Can We Focus on Lynching
Terry H. Schwadron
June 23, 2020
The horror of bodies hanging from trees continues — an expression of the some of the worst that humanity serves up. Let’s be clear: Lynching has no place in America.
It’s the “strange fruit” that Billie Holiday sang about, the thousands of which the National Memorial for Peace and Justice museum in Montgomery, Ala, has memorialized, and now, several new cases, some of which on investigation may not be suicides, as originally reported.
They include a 17-year-old African American boy hanging from a tree in an elementary school playground in Spring, TX., a Latino man in Houston, a Black man in New York City and two in Victorville and Palmdale, CA, Meanwhile, hate crime investigations of nooses being found have been reported from Oakland to New York City, and yesterday in the garage of race car driver Bubba Wallace, the spark behind removing Confederate flags from NASCAR races.
A new report by Byron Stevenson’s Equal Justice Institute has found that there were as many as 2,000 lynchings of Black citizens, many previously undiscovered, in the dozen years of Reconstruction following the Civil War, 1865–1877. It’s not just some ancient history: Between Reconstruction and now, there have been more than 4,400 lynchings of Blacks that have been symbolically memorialized in the Montgomery museum.
Every study suggests the numbers are undercounted for all the reasons that mob actions or acts of local retribution might be shelved. There were obvious reasons for KKK members to wear masks.

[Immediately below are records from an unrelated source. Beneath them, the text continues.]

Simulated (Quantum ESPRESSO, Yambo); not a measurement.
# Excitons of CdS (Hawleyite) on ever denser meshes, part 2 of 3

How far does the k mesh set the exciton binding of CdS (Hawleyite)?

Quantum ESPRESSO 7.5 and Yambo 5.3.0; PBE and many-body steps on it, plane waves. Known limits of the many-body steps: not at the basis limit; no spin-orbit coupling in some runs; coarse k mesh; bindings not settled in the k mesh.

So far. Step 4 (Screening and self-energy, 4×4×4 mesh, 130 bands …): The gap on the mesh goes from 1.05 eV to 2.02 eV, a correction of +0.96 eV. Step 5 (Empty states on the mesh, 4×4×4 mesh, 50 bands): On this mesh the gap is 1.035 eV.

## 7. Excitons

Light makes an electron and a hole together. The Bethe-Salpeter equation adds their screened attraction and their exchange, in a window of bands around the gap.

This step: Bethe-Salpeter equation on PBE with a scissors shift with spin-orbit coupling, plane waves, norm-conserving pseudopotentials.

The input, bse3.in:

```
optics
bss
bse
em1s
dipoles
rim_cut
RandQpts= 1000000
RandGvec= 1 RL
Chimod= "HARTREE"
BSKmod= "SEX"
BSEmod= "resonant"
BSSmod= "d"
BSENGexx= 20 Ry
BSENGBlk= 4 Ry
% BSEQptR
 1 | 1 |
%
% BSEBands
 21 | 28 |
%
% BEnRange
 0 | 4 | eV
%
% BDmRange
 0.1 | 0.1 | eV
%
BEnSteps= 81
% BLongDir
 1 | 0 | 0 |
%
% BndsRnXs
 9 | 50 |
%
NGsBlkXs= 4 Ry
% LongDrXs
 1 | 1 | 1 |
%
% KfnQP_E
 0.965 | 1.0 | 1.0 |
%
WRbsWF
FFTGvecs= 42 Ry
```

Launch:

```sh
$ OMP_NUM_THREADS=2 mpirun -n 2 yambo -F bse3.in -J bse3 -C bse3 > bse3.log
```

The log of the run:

Lynching means looking the captured victim in the eye and watching him or her writhe in pain until death. It is unusually violent.
Even if the White House ignores them, these events demand our attention, of course, at the least to help explain the deep-seated fears, feelings, anger and frustration with a society that seems not to want to remember these atrocities as current or continuing. You can hear it in conversations and policy debates that start with denying personal responsibility for slavery or the notion that an over-militarized attitude towards policing, particularly in Black and brown communities, can be regarded as institutionalized, systemic authority for brutality.
In these denials, there always is a Reason for brutal tactics, whether justified or not. By contrast, there seems to be no societal demand to explain nooses and hangings.
The history
Your moment of U.S. history: After the Civil War, Reconstruction brought the registration of thousands of black voters and the election of hundreds of Black officials, as well as with fierce resistance, ending in 1877 drained of federal resources. That resistance resulted in thousands of lynchings, often away from mobs, and mostly from the documents citing reasons that 140 years later, we find predictably absurd.
What lynchings did reflect was White Supremacy and hate, pure and simple. And they have left us a legacy of violence and racial discord that we may never fully resolve. Laws and legislation can go only so far; they don’t reach the individual heart.
The murders described in the new report include politically-motivated massacres, such as the killing of as many as 150 Black people who were protesting a fixed election in Colfax, La., and singular instances of brutality, such as when three white men set fire to a black man in Tennessee in 1873, “just for the fun of seeing” the man “jump,” as one of the killers later said. There was little official restraint for vigilante groups like the Klan, and the numbers of deaths are notoriously unreliable.
Other documented deaths include Black elected officials and a Black man who had the temerity to vote in a political convention to nominate a Republican governor.
“The local minister, the local doctor, the local lawyer, the head of the City Council — these are the guys inflicting violence,” historian Eric Foner of Columbia University told The New York Times. “Even more than that, it’s supported by the vast bulk of the population.”
What About Now?
When a couple of weeks ago, the two bodies in Southern California were found hanging, there were quick findings that they were suicides before authorities, prompted by demonstrations, launched a deeper investigation. It does seem odd that two Black people in different communities would pick hanging from trees, a symbol of hate, as the best means for suicide., one with a computer cord around his neck.
The FBI is monitoring the investigations by the Los Angeles County Sheriff in areas where there have been documented cases of both police abuse and white supremacist activity.
Along with the other cases in Texas and Tennessee, the cases would seem to highlight exactly the sort of hate that is the object of multi-ethnic street protests in 750 cities across the country. That these incidents may end up being suicides, what strikes me is just how near to the surface our deep hatreds lie, whatever the slogan of the day.
Calls for Black Lives Matter are drawing responses from some nebulous other side, which alternately wants to defend police procedures or just push back against perceived Black assertiveness or argue that I personally never got to where I am through White Privilege. One push on the street is drawing another push from the sidelines, spilling into the street.
That’s how Donald Trump thinks he wins by calling for force to maintain an orderly society in which he conveniently forgets that some citizens lack full rights.
Mine is a family that survived hate. Hate is not something for light weeding; it requires a full-on attack on every front, remembering always that equality is practical as well as aspirational.
We’re so focused on the removal of Confederate statues and clearing the store shelves of brand names with racial overtones that we are forgetting to look at ourselves and our decided indifference to all that is represented by these lynchings.
Americans can do better. And we must.